How Does Liquidity Provision Work?
Robin’s liquidity layer is designed to align long-term capital with deep, efficient prediction markets. Now built on Berachain, Robin leverages Kodiak, a Uniswap v3-style CLAMM, to offer fine-grained liquidity control while farming native yield across the Berachain ecosystem.
Robin allows passive LPs to earn both swap fees and protocol-native yield, creating sustainable incentives for liquidity providers and ensuring tradable depth for market participants.
Core Mechanism: LPs Mint and Seed Markets
Liquidity Providers (LPs) kick off by minting equal amounts of YES
and NO
outcome tokens for a specific market using the Robin Minting Contract.
Here’s how the system works:
Deposit: LPs deposit a stablecoin (USDC.e) into the Conditional Token Contract.
Mint: The contract mints an equal amount of
YES
andNO
outcome tokens.Provide Liquidity: LPs supply both tokens into a Kodiak CLAMM pool, forming the core liquidity for that prediction market.
Deploy Yield: The stablecoins used to mint the outcome tokens are routed into whitelisted yield strategies (e.g. Berachain-native protocols like Berps, Ethena, or other PoL-eligible vaults).
Through this flow, Robin transforms passive LPs into capital-efficient market-makers that:
Earn swap fees as traders speculate on outcomes,
Accrue yield on the stablecoin collateral while it is deployed in DeFi.
This structure means LPs don’t need to actively manage orders—they earn from both market volume and background yield.
Concentrated Liquidity and Structured Pricing via Kodiak
Robin leverages Kodiak’s CLAMM architecture to support concentrated liquidity bands, mirroring the effect of a limit order book:
LPs can define price ranges in which they are willing to provide liquidity, similar to placing passive limit orders.
Liquidity can be stacked around market-relevant prices (e.g. near 0.50) to ensure tight spreads and minimal slippage.
Because prediction markets often cluster near binary prices (e.g. 0.30 or 0.70), LPs can strategically position liquidity to maximize efficiency.
This provides:
AMM-style continuous trading with
Orderbook-style price discovery, optimizing for both UX and capital utilization.
Yield-Weighted Liquidity Strategy
Robin incorporates time-weighted yield accrual for LPs:
LPs who enter early in the market cycle earn a greater portion of the yield.
A soft cutoff is applied near market resolution to prevent last-minute minting designed to capture yield without providing real liquidity.
Yield is locked to LP tokens, and only redeemable at market settlement.

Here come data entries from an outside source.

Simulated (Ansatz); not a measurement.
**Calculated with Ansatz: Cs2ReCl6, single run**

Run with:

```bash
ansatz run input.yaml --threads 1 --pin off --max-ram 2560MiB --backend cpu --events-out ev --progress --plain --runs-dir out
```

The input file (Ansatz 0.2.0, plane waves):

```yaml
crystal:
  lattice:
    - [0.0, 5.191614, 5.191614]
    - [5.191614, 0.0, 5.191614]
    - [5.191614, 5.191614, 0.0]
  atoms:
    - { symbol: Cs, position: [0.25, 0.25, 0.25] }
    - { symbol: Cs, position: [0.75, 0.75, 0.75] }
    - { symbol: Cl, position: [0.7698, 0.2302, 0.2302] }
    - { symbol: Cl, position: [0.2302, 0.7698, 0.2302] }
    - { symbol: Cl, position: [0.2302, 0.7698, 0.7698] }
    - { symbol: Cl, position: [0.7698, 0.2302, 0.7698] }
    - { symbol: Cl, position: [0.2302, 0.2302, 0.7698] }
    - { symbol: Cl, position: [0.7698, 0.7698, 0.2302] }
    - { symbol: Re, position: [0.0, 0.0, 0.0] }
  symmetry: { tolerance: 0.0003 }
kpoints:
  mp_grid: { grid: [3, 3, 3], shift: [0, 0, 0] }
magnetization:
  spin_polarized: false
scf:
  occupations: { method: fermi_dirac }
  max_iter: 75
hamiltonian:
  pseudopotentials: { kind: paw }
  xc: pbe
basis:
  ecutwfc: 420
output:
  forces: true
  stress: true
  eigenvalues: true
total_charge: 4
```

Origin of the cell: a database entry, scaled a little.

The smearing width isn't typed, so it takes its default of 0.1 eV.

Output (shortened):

This mechanism preserves economic integrity and prevents yield arbitrage.
Summary
Robin’s liquidity layer on Berachain reimagines prediction market capital efficiency:
CLAMM-based price control via Kodiak for tight spreads and efficient routing
Vault-deployed stablecoin yield for background capital productivity
Time-weighted incentives to align LP behavior with healthy market function
By combining structured liquidity with composable yield strategies, Robin delivers a robust, sustainable system for trading the future.